Showing that $(x+1)$ is prime but not maximal in $\mathbb{C} [x,y]$

Question

I'm trying to show that $(x+1)$ is prime but not maximal in $\mathbb{C} [x,y]$.

Is is not maximal because $(x+1)\subset (x)$. But why is it prime? I know that it is enough to show: x + 1 is prime, as element in $\mathbb{C} [x,y]$.

Thanks

Answer 1

The ideal $(x+1)$ is indeed not maximal, but it is false that $(x+1)\subset(x)$. A maximal ideal containing it is, for instance, $(x+1,y)$.

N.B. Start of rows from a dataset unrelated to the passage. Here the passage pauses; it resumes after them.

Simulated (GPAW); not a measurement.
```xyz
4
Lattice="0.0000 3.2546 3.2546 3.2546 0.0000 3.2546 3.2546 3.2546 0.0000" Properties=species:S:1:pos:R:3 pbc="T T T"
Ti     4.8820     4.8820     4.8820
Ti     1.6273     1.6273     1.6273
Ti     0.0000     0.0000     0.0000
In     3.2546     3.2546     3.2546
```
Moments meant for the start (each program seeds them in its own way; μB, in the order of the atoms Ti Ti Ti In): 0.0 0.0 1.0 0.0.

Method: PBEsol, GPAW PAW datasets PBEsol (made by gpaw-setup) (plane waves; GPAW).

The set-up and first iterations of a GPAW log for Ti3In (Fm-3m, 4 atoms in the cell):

A way to show that $(x+1)$ is prime is to observe that it is the kernel of the surjective homomorphism $$ f:\Bbb C[x,y]\longrightarrow\Bbb C[y],\qquad f(P(x,y))=P(-1,y). $$ Thus $(x+1)$ is prime because $\Bbb C[y]$ is a domain.

Answer 2

Here's a hint extracted from one of my old sci.math posts:

Even easier: the ideals $\rm\ (x\!+\!1)\ <\ (x\!+\!1,y)\ < 1\ $ are distinct primes$\ \ $ (or $1$)
since their residue rings $\rm\ \ C[y]\ \ >\ \ \ \ \ \ \Bbb C\ \ \ \ < \ \ \ 0\ $ are distinct domains (or $0$)